The dark, disturbing film centers around three women striving to find their place at an elite Northeastern university that offers up a sort of redemptive radical inclusion that now promises to forget a past that history won't so easily forget. Master haunts from its opening moments, the entrances of Gail (Regina Hall), Jasmine (Zoe Renee), and Liv (Amber Gray) all marked by a pronounced sense of otherness bleeding through the walls of this revered institution haunted by the ghosts of its past and present. 

All three persevere, at times seeming to reach out toward one another yet never fully seeking connection because it would seem that there are forces at work that seek to deny it. Jasmine is at the core here, a rare Black scholar at a prestigious university now embracing inclusion yet undeniably built upon the haunted foundations of racism and submission. Her all-white welcoming committee reaches out with the sort of polished sheen that instantly feels uncomfortable, a discomfort magnified by word that her assigned room is one of the university's infamous haunted locales where she will reside alongside an entitled white roommate oblivious to her own entitlement. 

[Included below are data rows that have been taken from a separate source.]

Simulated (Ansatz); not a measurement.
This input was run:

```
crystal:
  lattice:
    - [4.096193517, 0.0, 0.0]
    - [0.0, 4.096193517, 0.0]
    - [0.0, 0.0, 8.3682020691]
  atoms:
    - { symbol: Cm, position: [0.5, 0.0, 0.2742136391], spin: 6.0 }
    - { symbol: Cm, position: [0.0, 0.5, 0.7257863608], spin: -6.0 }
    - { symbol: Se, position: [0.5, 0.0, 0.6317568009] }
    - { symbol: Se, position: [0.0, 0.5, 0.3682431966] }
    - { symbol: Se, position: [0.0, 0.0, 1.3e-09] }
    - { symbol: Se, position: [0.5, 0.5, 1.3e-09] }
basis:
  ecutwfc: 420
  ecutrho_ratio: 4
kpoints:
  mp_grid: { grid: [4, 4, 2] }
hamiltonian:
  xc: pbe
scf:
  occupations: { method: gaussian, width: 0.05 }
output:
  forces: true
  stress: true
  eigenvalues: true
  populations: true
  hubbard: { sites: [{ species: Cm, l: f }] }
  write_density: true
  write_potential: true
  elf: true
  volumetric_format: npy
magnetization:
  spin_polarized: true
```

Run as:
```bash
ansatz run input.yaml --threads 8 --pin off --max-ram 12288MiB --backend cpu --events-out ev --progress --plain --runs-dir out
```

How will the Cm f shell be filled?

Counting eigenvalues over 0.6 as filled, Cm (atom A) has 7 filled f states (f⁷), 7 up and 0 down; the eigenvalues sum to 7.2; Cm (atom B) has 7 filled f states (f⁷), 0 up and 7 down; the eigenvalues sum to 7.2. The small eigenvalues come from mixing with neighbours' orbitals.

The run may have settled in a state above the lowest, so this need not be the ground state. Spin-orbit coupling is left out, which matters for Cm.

Diallo taps into the existing horror of the story as it unfolds. There's no need to amplify it, not really, but Master finds those places often left underneath the surface and less visible to the naked eye. It's horror, there's no mistaking that, though it's less traditional horror and more deeply ingrained horror more grounded in truth than cinema. This is who we are - Diallo just makes us look at it. 

Master practically submerges us in Jasmine's traumas, Charlotte Hornsby's cinematography enveloping the darkness and forcing us to, at times, squint toward light that may or may not exist. Desperate to survive and even thrive in this setting, Jasmine's increasing sense of alienation becomes our own even while her menace remains unidentified. 

Jasmine's alienation is institutionalized, those who would proclaim inclusion surround her but the inclusion here never recognizes the necessity of equity and belonging, the monsters of the past far more powerful than symbolic gestures and faux inclusion. Jasmine may be present, but there is no inclusion. 

Gail is, at least for now, the university's sole tenured Black professor and has recently been named a Master, or Dean of Students, the first Black in the school's history to hold the position. Yet, the deeper her immersion within the school's tapestry the more realizes a sense of tokenism that begins to dominate her even as Professor Beckman (Amber Gray) begins eyeing a tenure position despite some resistance from those concerned about her outspoken ways. 

While Master utilizes the horror genre in its exploration of institutionalized racism, being neither the first nor likely last film to do so, it is more a suspenseful thriller than a true horror film as the horror lies in the story itself. Diallo dangles multiple threads here, some more successfully than others, and yet the lessons being displayed here are unforgettable in their haunting simplicity. Diallo's ensemble cast is exceptional here. Zoe Renee is mesmerizing as an incoming freshman practically swallowed up by her institution, while Regina Hall is simply stellar as the house Master who realizes this house to which she's devoted her professional life is haunted. Amber Gray rounds out the leading trio sublimely, though even the film's bit players remarkably capture the seamless tapestry of racism remains even after events have been set aside and old practices become new. 

Diallo herself instantly becomes a filmmaker to watch with an impressive eye for both storytelling and visual imagery. Master looks jarringly beautiful, a sort of low-key Gothicism perfectly representing past and present and perhaps even future. The horrors here are deeply ingrained, social meeting supernatural into a cultural tapestry of doubt and instability fueling psychological traumas not easily erased but far too easily set aside. Master looks to be one of the year's most impressive feature debuts by a filmmaker. 

Fearless and uncompromising, Mariama Diallo has given us a film that deserves to be remembered and even more so deserves to be acted upon.